Letters are subject to editing.

Story of priest’s past struggles with alcoholism appreciated

I am writing in appreciation for the article in the Anglican Journal about the Rev. Matthew Martin’s struggles with alcohol, “Clergy should show their wounds, says priest who opened up about past alcoholism” (Oct. 2018, p. 1). As we priests show our vulnerability, so we will help give others the courage to show theirs. None of us is perfect. Jesus came for the imperfect. He also suffered himself, allowing himself to be vulnerable, so that we may know that he is with us in our vulnerability.

I write as one who struggles with addiction. My father suffered from alcoholism to cover his pain. I take part in Al-Anon meetings, which are of great benefit to me.

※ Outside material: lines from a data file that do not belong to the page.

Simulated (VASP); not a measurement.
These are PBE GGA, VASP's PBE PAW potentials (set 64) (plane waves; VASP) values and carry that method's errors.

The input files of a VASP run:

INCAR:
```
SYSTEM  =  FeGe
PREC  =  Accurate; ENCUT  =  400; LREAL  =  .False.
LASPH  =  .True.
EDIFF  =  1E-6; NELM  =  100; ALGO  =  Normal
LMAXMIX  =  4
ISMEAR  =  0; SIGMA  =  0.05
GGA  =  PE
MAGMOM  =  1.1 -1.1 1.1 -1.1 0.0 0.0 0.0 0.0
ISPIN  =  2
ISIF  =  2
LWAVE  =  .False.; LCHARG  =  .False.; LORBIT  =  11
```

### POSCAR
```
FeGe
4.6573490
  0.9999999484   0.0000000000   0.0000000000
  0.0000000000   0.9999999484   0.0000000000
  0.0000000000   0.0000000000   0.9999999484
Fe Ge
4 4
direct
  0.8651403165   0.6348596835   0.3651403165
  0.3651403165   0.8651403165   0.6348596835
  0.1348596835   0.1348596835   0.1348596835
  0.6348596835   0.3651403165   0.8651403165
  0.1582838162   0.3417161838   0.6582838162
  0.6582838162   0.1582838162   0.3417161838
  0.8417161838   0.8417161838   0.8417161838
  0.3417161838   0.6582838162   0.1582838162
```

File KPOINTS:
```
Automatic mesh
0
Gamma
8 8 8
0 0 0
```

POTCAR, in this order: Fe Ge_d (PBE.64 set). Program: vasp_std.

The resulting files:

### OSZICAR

Thank you, Matthew Martin, for sharing. Thank you, Anglican Journal, for printing. We clergy are not perfect.

John Serjeantson
Cowansville, Que.

Views of scientists wanted

A section report (“Christianity and Social Order”) of the 1988 Lambeth Conference stated that “Science and Christianity need to see themselves…as allies.” The report went on to commend “principled interpretation of facts”—a wish that must surely resonate with us today.

While we all depend on “science” in many ways, the partnership commended is not, I think, as visible in the Journal as it might be. Could concerned, conscientious scientists write on key issues? Could you have a regular report from this frontier?

(Dr.) Frank Thompson
Parry Sound, Ont.

Reader would not read digital-only Journal

I attend the Church of the Ascension in Hamilton, Ont., and I am a “cradle” Anglican. (I am now 61 years old, and I am NOT computer literate.)

I receive both the Anglican Journal and the Niagara Anglican, and read them thoroughly. I look forward to their arrival in the post. (I even cut out some of the photos and keep them.)

I have already sent in my annual donation for 2018. (I send in annually $110.00.)

If the Anglican Journal and the Niagara Anglican no longer publish in print format but go digital-only, I will no longer be reading them. Also, I will discontinue financial contributions.

I hope that the newspapers continue to arrive in the mail. I also hope that there will continue to be an independent editorial policy. (I don’t think you will continue to be an award-winning paper, without one.)

I would be willing to pay for a subscription.

(Mrs.) Abby Mulvihill
Hamilton, Ont.

Church should stop doing marriages

A solution to the same-sex marriage problem is for the Anglican church to discontinue all marriage services—no more marriages.